Fine Wines Outlook – September 2014

This month’s outlook comes a bit late as we were rather tied up with our last two heavily over-subscribed mailers. Our sincere apologies again to many of those whom we had to turn down as we typically like to offer wines which are small in production. But as they say, there’s always another great offer around the corner and September promises to be a bumper month from us. As a heads-up, our offers typically come online around 11am on Tues and Thurs. So do keep a look out!
Over the past month we have also met many new faces amongst our clients. To me, one of the joys of being in this business is to meet fellow wine-lovers. We appreciate the growing diversity of interests amongst the wine-loving community here, from cult Argentinian Malbecs to Spanish Mencia. Wine is deeply personal yet broad, so we do encourage you to try many of the interesting offers we send out. For us personally, lately we have been smitten with wines from Piedmont but who can blame us, the Nebbiolo grape is probably the most similar to Pinot Noir from Burgundy.
Once again, we would like to assure you of our provenance. We have been clients of many of our suppliers in Europe over the years for our own collection and thus far we have been more than satisfied. Our wines are shipped in to Singapore via air-freight or reefer. We use the industry leaders in wine logistics and store our wines in dedicated wine storage in Extra Space. And as they say again, the proof is in the pudding; judging from our expanding base of regular clients.
In September, we will have more exciting new offers. A reefer has just arrived bearing our latest wines and we look forward to sharing them with you. Some parcels of aged Rieslings, top Barolos and Barbarescos (our new love), classic Bordeauxs, grower Champagnes and of course, top Burgundies of all kinds and forms. As one of our loyal customers said, we offer wines with a story… and we are proud of that. Exciting times ahead!

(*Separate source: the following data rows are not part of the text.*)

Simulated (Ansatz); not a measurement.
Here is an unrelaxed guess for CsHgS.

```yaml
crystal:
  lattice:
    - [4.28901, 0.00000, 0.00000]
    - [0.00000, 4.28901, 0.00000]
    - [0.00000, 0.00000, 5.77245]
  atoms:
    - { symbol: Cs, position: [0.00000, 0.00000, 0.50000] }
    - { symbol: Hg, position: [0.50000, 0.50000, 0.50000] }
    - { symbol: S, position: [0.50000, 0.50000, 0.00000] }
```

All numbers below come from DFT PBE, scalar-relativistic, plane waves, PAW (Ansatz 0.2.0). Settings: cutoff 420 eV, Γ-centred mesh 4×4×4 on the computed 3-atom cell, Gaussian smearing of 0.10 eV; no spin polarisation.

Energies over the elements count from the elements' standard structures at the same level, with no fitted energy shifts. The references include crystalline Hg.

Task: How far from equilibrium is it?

We had a Jadot Jeroboam (3L or equivalent to four 750ml bottles) in our offer last month and we were startled at the amount of inquiries we received. To be sure, Burgundy Jeroboams are extremely rare and to find one of impeccable provenance is next to impossible. We have since then liaised with our contacts at Louis Jadot and cajoled them into parting with more such giant bottles. They are all ex-Domaine and are only labelled and wax-sealed after we place our orders. And to sweeten the deal, they come in a lovely single OWC (as shown above).

We can’t think of a better way to inaugurate a special event than by having these giants on the table. We will be doing a small offer late Monday morning for an assorted range from the 2009 to 2011 vintage (both 1er and Grand Crus). All are in extremely limited quantities so fastest fingers first. If you have any specific request, do drop us an email.

What WEA have been drinking…
We started off the month with a Vosne and Puligny 1er Cru dinner. Saw some old and new faces but with this theme, I knew there would be some very good wines. A 2009 Louis Carillon P-M 1er Les Perrières kicked off the proceedings. Very young but perfectly balanced despite the warm vintage. Amazing length too. Next up, the 2004 Jean-Michel Gaunoux P-M 1er Les Folatières was not a Domaine I see often. The color seems to have aged rather prematurely but without notes of oxidation on the palate. It was lean with great minerality and it can only be a Folatières. A pair of very aged wines turned out to be a 1988 and 1996 Louis Carillon P-M 1er Champs Canet. It was looking to be a great night when three Carillons made an appearance. The 1988 was in perfect harmony, the epitome of aged white Burgs while the 1996 was a little too sharp in acidity and paled in comparison. Another young wine was popped, 2010 Henri Boillot P-M 1er Les Pucelles. This was clearly infanticide – the acidity and structure needed many more years to mellow down but I have no doubt this will bloom into a gorgeous wine.
A 2009 Ulysse Collin Extra Brut “Les Roises” cleansed our palate with its rounded profile before we moved to the Pearl of the Cote. We started with a bang with 2010 Lucien Le Moine V-R 1er Aux Malconsorts which showed tremendous potential and purity; a sign of a great future. The 2003 Robert Arnoux Vosne-Romanée 1er Les Chaumes however, shocked everyone with its elegance despite the vintage. Finally, last two wines which happened to be1998 V-R 1er Les Suchots from both Nicolas Potel and Maniere-Noirot. Don’t ask me about the latter as this was the first time I encountered this producer. Potel was ripe and a tad flabby while the M-N had tonnes of finesse. These ’98s seem to have shed off the hard tannins which plagued them since young.
Mid-month we had a 1970 Gaja Barbaresco which was stinky when popped and poured but opened up with tea and herbal aromatics on the next day. Please decant old Baroli/Barbarescos! Next up an infanticide of 2011 Rousseau Charmes-Chambertin. As usual with Rousseau, purity is the name of the game though for this case the wine was extremely primary and would definitely improve with some age. The 2004 J.F. Mugnier N.S.G 1er Clos de la Marechale in contrast was rather matured but the greenness had blown off a fair bit since release. Last bottle to end the month was the 2005 Clinet which after an hour of air, opened up beautifully with lots of red plummy fruits and a staggering finish. This was a crowd-pleaser!